In a message dated 98-02-26 02:00:37 EST, you write:

<< The person who was worried that it might upset people to learn that a
 tune they are singing is based on a nursery rhyme (or a drinking song)
 shouldn't be so concerned. >>

It would be naive....Arguments over the use of "profane" or secular melodies
go all the way back to the use of Piyutim, which are sung to (then popular)
Arabic melodies.  Most of my favorite Chassidic nigunum are related to Russian
folk songs....The origin of the melody is irrelevant.  The point to make holy
through usage...how we elevate the mundane is the ikar.

Lori
___________________

There's no intrinsic reason why a nursery tune, depending on the tune,
might not seem appropriate for some religious text. But there's also no
intrinsic reason why another nursery tune applied to that same religious
text might still sound like a nursery tune.

My point was not that "it might upset people to learn that a tune they
are singing is based on a nursery rhyme (or a drinking song)." As I pointed
out when talking about the Romanian folk song as the source of the tune
of "Hatikbah", I think this is ... well, I agree with Lori, it's naive.

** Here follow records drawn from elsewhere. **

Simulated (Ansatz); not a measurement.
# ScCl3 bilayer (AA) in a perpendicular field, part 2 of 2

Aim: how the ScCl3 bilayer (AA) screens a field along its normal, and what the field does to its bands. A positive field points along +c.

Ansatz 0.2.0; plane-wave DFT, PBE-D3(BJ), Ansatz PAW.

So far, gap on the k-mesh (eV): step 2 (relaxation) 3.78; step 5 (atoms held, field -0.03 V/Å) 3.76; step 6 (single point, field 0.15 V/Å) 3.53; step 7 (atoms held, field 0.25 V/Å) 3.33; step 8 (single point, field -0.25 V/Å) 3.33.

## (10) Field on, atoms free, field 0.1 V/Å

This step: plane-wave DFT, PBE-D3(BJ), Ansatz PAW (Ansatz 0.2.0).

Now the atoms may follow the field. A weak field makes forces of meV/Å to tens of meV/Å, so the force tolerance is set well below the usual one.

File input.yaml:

My point was, rather, that it might upset people to suddenly become aware
that the tune they've been singing all these years REALLY SOUNDS like a
nursery rhyme (or a drinking song).

Lori writes: "The origin of the melody is irrelevant. The point [is] to
make [t] holy through usage...how we elevat the mundane is the ikar."
Right. The empasis is on the MELODY, not the ORIGIN of it. But the other
side of the coin is, not every melody is suitable . And for all the
hasidim that wnet around looking for goyishe melodies to liberate from
their _klippes_, they were not going to choose just any melody. They
were exercising discrimination, and in my view, some of them exercised
it very well, and some not so well.

Now, according to one way of looking at it, we're dealing here with some
issues that have nothing to do with musical taste and ethos. For example,
it may be -- i don't know, but it may be -- that the several-generations-
back Lubovicher rebbe that chose the Russian drinking song "Ne zhurite
Brati" to sing _with all the original words, in Russian_, chose it
precisely because here was a song which definitely had A LOT of klippes
(=imprisonment in matter). So let's have rakhmones on this _farfalene_
tune and work to sanctify it. While another rebbe would not have dreamt
of such a thing, but would have looked for tunes that were really
trying already, i.e. that showed real promise. A lot of melodies in
eastern Europe are very beautiful in a Jewish sort of way. So, according
to another way of lloking at it, the issue of beauty/ethos/appropriateness
of the music itself IS NOT different from the issue of holiness.

The second is my interpretation. I don't think "anything goes". I agree
with Wendy. It's not that we automatically elevate any tune by using it
in a religious function. Some tunes may lower us, coarsen us, instead --
because they are just crummy tunes. Which, exactly? Well, there are
different functions, and we're not all the same and we don't even all
come from the same tradition. But whatever our ultimate judgments about
this, I don't think we (especiallymusicians) should just shrug it off
and say "Whatever..." It would be better to accept that it is an issue.
It's not the ORIGIN of the tune, it's the ETHOS or TAM of the tune.